MLFTC Collaboration at the Aurora Institute Symposium

Last month in Palm Springs, California, leaders from the Center for Whole-Child Education (formerly known as Turnaround for Children), the Center on Reinventing Public Education (CRPE) and the Next Education Workforce initiative — all components of Arizona State University’s Mary Lou Fulton Teachers College (MLFTC) — joined forces for the first time at a major conference, presenting at the Aurora Institute Symposium 2023.

During the standing-room-only panel, “Whole-Child Learning Requires Whole-System Solutions: Integrating the Science of Learning, Instructional Practice and School Design for Educational Equity,” representatives of the three organizations collectively conveyed that achieving equitable learning outcomes requires systemic innovation across three levels: the science of learning, instructional practice and organizational design. They also argued — and embodied the argument — that solutions to these complex issues demand an unprecedented level and spirit of collaboration.

To inspire that kind of collaboration, Jazmin Hernandez Lavezzo, Director of Partner Impact at the Center for Whole-Child Education, set the stage by inviting all presenters to include authentic, personal background details in their introductions in an effort to deepen and build connections with others — a gesture that reverberated throughout the room, with attendees turning toward each other in the audience to join in. The panel featured Lisa Maresso Wyatt, Senior Director, Whole-School Models and Scaled Support, Next Education Workforce initiative at MLFTC; Bree Dusseault, Principal and Managing Director at CRPE; and Gretchen Livesey, also a Director of Partner Impact from the Center for Whole-Child Education.

The Science Behind Student Belonging

A central theme permeated the discussion: creating a sense of belonging in schools. Each panelist contributed a unique perspective. Livesey delved into the science of learning and development, exploring how social exclusion or a lack of connectedness to school activates the same centers in the brain as physical pain, in many ways signaling a similar threat to survival and well-being.

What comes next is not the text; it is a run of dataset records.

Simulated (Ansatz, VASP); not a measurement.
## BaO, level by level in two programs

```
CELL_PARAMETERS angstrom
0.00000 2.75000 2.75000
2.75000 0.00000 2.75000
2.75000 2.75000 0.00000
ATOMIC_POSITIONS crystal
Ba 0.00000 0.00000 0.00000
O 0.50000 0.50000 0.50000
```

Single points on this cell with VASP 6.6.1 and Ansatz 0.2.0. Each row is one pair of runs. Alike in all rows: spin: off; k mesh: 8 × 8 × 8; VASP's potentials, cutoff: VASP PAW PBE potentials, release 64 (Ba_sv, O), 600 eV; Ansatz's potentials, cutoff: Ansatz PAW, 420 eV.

Dusseault brought to light the current state of American students, highlighting their voices and experiences from the new CRPE report, The State of the American Student: Fall 2023, which highlights, for example, that students want adults and people of power to finally listen to what they have been saying for many years: They want change. The report shares that students want adults to focus squarely on their well-being, “not on the myriad distractions that seem to consume school boards and state and federal policy debates.”

Maresso Wyatt from the Next Education Workforce Initiative shared a compelling narrative about her own experience as an education professional, emphasizing how educators can maintain a sense of self, a sense of belonging and individual expertise as they work in team-based staffing models.

This year, the Aurora Institute Symposium overarchingly revolved around competency-based education (CBE), fruitful terrain for whole-child development and the message from the panel resonated profoundly: Even as we work to revolutionize and expand the realm of personalized learning, science shows that students must never lose the communal and community-building experiences vital for their development.

The symposium’s audience posed thought-provoking questions, including:

  • If you were designing a school from scratch with a central focus on belonging, what would you do?
  • Are schools taking the right steps to create the kind of belonging that leads to better learning conditions and, presumably, better learning outcomes? How do we know what those are?

The panel’s challenge was to unite to meet the urgent needs of students today while building adaptive learning environments capable of addressing complex challenges in the future. That’s a shift that must apply at all levels, from policymakers shaping education to schools tailoring their approaches to individual students.

An Inspiring Beginning

This symposium was an inspiring beginning for the collaborative work to come. The combined insight and expertise of the Center for Whole-Child Education, the Center on Reinventing Public Education and the Next Education Workforce initiative can be a powerful force for designing scalable solutions that can make education practice and education systems more effective, equitable and sustainable.